Computational Fluid Dynamics
Understanding and predicting physical phenomena is vital in modern engineering and scientific fields. Our research lab focuses on analyzing and predicting fluid flow and heat transfer phenomena with high accuracy by combining advanced numerical methods and parallel computing technologies. Specifically, we use Computational Fluid Dynamics (CFD) techniques to study a wide range of physical problems, from larger-scale phenomena like micro-urban climate to extreme conditions involving high Rayleigh numbers and gas turbine engine nozzles. Below are the main research areas of our lab:
Micro-Urban Climate Studies
Our lab conducts research on various thermal and flow phenomena that occur within cities. Cities are highly sensitive to climate change and environmental issues, and urban heat island effects or wind path formations at the micro-scale have a significant impact on urban planning and infrastructure design. To address these challenges, we use CFD to model and simulate the heat transfer and fluid flow phenomena occurring in urban environments. We combine large-scale urban data with climate models to perform simulations and seek optimization methods to improve heat transfer efficiency within cities.

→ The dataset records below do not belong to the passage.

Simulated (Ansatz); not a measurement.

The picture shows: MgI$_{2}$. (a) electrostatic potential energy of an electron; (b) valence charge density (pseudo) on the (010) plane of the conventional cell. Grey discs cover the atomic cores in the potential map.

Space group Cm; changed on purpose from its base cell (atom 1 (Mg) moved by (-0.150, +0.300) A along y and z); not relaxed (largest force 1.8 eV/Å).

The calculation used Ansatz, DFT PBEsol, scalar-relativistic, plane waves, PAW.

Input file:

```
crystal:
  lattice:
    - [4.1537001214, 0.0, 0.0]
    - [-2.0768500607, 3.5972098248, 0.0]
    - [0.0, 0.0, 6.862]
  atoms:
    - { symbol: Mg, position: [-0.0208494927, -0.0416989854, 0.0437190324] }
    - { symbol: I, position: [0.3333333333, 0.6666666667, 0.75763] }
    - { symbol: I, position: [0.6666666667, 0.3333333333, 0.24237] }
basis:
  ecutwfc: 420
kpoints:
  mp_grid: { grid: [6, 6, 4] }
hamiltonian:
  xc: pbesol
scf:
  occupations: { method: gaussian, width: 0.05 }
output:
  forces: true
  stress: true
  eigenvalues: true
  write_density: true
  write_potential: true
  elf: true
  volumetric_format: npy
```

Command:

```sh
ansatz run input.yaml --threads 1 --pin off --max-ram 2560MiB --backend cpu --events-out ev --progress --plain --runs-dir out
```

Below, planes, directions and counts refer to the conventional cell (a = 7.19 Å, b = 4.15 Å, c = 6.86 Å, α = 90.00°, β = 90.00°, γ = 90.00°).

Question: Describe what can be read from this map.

Simulation of Flow and Heat Transfer in Energy Systems Under Extreme Conditions
We also investigate fluid flow and heat transfer phenomena under extreme conditions, such as high Rayleigh numbers, high temperatures, and high pressures. For example, the heat transfer inside gas turbine engine nozzles is critical for turbine performance and efficiency. As gas turbine engines operate under extreme conditions, accurate numerical analysis and simulation are essential. Our lab uses CFD to analyze physical phenomena in these harsh environments and validates the accuracy of the models through comparison with experimental data.
Particle Behavior and Multiphase Flow Simulations
The behavior of particles associated with fluid flow is an important research topic in many industrial applications. For instance, fuel particle combustion or aerosol distribution plays a significant role in aerospace engine and environmental engineering. Our lab develops models to simulate particle behavior and analyzes it using CFD simulations. We focus on the interaction between particles and fluids, heat transfer, and collision phenomena, addressing multiphase flow problems with advanced algorithms.
Development of High-Accurate/High-Efficient Numerical Methods for Solving Thermal and Flow Systems
Our lab continuously develops new methods and algorithms to achieve high-accuracy and high-efficiency in numerical simulations. This is crucial for solving complex problems such as unsteady flow and turbulence, particularly in extreme environments with parallel computing. We focus on enhancing the accuracy and efficiency of existing methods, developing high-order numerical schemes for precise analysis of complex boundary layer flows, ensuring computational stability, and improving overall solution quality
Our lab conducts in-depth research on a wide range of physical phenomena and develops new methods for high-accuracy CFD-based simulations by combining numerical analysis and parallel computing technologies. From micro-urban climate studies to extreme conditions such as high Rayleigh numbers, particle behavior, and multiphase flow, we cover a diverse array of research areas. Through theoretical analysis and experimental validation, we contribute to solving real-world problems.
Looking forward, our lab will continue to explore new research topics and further develop CFD-based numerical methods and parallel computing technologies to provide effective solutions to complex physical problems.